The increasing availability of ever-more-impressive technology proves an opportunity for many people, from a vast range of ideological perspectives, to contemplate what these new machines will mean for society. Thusly the term “freedom” becomes bandied about with increasing frequency in technological contexts, even as the many groups making use of this f-word obfuscate instead of presenting what they truly mean by the term.

At risk of being crude, the labor historian who views factory machines and the libertarian praising 3D-printers may both couch their views in a discussion of “freedom” but they do not mean the same thing when they use the term.

Such is in clear evidence in J.D. Tuccille’s recent posting at (“free minds and free markets”) titled “In the Fight for Freedom, Technology Gives Individuals an Edge Over Governments” with the slightly chilling subtitle “A cold civil war brews between empowered individuals and controlling officials.” The title of the piece alone gives one pause, and invoking “a cold civil war” is a masterstroke of hyperbolic attention getting (my original plan had been to write a response to a recent Reason piece titled “Were the Luddites Right” [an article that—as is no surprise—uses the Luddites as technophobic bogeymen]). Indeed our personal definitions of “freedom” make it hard to resist articles trumpeting the “fight for freedom,” even as we remind ourselves that we may have a very different definition of the term than the authors of a given article (as may you and I [oh, dear reader] may have very different definitions of the term as well).

The argument that Tuccille presents is what one would logically expect to find from a mainstream Libertarian publication (which Reason magazine is [though it has some clearly conservative overtones]). In Tuccille’s view the US government (and certain other world governments) are out to control and they are doing more and more to regiment the economic and social lives of the citizenry, thus technology provides a way for “empowered individuals” to (you guessed it) “fight for freedom.” Digital encryption, Bitcoins, and 3D-printers are all the tools that will allow the combatants in the new “cold civil war” to fight back against government overreach. After praising these new technologies Tuccille concludes with gusto:

“Governments have always attempted to monitor and direct the people under their control. Now new technologies are giving individuals ever-more power to ignore and defy their rulers. If current trends continue, the future may be populated by frustrated governors and ungovernable individuals.”

Tuccille makes many a good point. You need not agree with all of his premises to recognize that encryption can help protect against governmental snooping, you need not be obsessed with currency fluctuations to find Bitcoins interesting, and you need not want your very own 3D printed gun (more on that here) to recognize that 3D-printers are a fascinating development. In the article Tuccille casts the situation as one in which a person’s attitude towards such devices determines:

“the side you’ve chosen in the cold civil war.”

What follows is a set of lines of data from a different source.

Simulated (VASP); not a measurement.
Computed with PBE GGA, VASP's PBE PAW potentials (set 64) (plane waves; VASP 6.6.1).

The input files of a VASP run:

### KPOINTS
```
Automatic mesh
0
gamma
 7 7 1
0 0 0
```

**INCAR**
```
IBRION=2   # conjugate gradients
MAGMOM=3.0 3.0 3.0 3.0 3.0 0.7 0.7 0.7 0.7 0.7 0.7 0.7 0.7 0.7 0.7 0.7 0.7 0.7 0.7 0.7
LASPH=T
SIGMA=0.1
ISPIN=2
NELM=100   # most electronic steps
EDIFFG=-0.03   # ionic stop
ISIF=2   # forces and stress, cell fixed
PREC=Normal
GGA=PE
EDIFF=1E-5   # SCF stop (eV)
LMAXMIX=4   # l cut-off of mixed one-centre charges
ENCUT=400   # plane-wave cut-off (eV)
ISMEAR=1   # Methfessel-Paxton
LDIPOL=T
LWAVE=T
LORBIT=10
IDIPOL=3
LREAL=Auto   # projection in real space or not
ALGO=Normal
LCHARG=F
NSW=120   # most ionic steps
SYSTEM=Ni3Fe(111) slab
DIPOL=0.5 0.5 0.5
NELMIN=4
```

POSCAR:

And thus, Tuccille falls victim to binary “1s and 0s” thinking, which undercuts his argument by failing to properly allow for nuance when his argument desperately needs some After all, finding 3D printed weaponry concerning does not mean that one supports governmental tyranny, it means that one finds 3D printed weaponry concerning.

Yet the main weakness that harms Tuccille’s discussion of technology and freedom is one that is common across many political ideologies when discussing technology, though in Tuccille’s piece it is given a (expectedly) Libertarian spin. The government, Tuccille warns, is out to repress its citizens ever more and he calls upon the specter of Orwell’s Big Brother to bolster his view. In this way Tuccille is a compatriot of Google’s Eric Schmidt whose recent writings about technology and authoritarianism (more on that here [even more on that here]) cast a world in which the government will use technology as a repressive force even as citizens will use the technology to resist.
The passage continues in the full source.